The Apache Spark team has integrated the Pandas API in the product's latest 3.2 release. With this change, dataframe processing can be scaled to multiple clusters or multiple processors in a single machine using the PySpark execution engine.
Accelerating transformation and analysis of multidimensional (e.g. NumPy arrays) and tabular (e.g. Pandas dataframes) data in Python is a fast-growing field with many ongoing projects. There have been two main lines of strategies to solve the scaling issues, by leveraging parallelization capabilities of GPUs (e.g. CuPy for arrays, Rapids CuDF for dataframes) and by using multiple processors (e.g. Spark, Dask, Ray).
Processing large amounts of data in a distributed fashion using CPU nodes allows an economical solution for analytics purposes compared to GPUs that are limited by available memory and their relatively high price. As one of the most popular engines exploiting multiple clusters, Apache Spark has been aiming to become more Pythonic and capture more of the Python data-science ecosystem with its Project Zen. The development of a Pandas-compatible API was an important part of this initiative. Similar efforts to expose Pandas API can also be seen in alternative distributed computing libraries such as Ray/Dask-based Modin and in Apache Arrow-based Vaex.
The original Pandas library was not designed to optimize scaling. As stated by its creator, several considerations were left behind such as memory-mapped data storage options. Yet, Pandas is still the second-most-loved library in the Stack Overflow Developer Survey (2021) within the Python numerical computation ecosystem. This shows why standardization of tabular data processing API may be led by Pandas as its adoption grows.
Fig-1: The overview of the PySpark components with the addition of the Pandas API.

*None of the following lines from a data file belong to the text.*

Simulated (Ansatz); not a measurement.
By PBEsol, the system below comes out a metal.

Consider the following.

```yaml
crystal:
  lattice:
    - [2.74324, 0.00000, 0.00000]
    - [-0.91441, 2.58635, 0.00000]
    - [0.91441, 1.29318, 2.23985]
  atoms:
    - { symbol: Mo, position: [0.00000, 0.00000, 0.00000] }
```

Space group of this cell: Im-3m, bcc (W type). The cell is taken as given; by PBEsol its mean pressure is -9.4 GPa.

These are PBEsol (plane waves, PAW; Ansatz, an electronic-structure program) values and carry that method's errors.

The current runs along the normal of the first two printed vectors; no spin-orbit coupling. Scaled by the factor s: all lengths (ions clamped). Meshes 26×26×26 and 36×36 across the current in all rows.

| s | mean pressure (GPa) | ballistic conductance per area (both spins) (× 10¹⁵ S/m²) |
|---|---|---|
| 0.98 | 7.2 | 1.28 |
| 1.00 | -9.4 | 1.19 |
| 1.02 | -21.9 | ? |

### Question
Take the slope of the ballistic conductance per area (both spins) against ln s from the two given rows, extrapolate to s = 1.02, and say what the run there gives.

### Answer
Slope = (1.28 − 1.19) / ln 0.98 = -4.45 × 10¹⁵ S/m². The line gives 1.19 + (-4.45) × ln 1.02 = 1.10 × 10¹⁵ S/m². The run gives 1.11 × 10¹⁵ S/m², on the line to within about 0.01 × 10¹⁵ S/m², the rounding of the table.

Development of the API has been ongoing for several years in a separate Koalas project. Koalas was designed to be an API bridge on top of PySpark dataframes and utilized the same execution engine by converting the Pandas instructions to Spark SQL plan (Fig-1). By merging Koalas into the main PySpark codebase, the project now targets simpler porting of already existing Pandas code to Spark clusters and quick transitions between PySpark and Pandas APIs.
For the next releases, the Spark team aims to bring the current 83% coverage of the pandas API to 90%, increase the type annotation in the codebase, and further improve the performance and stabilization of the API.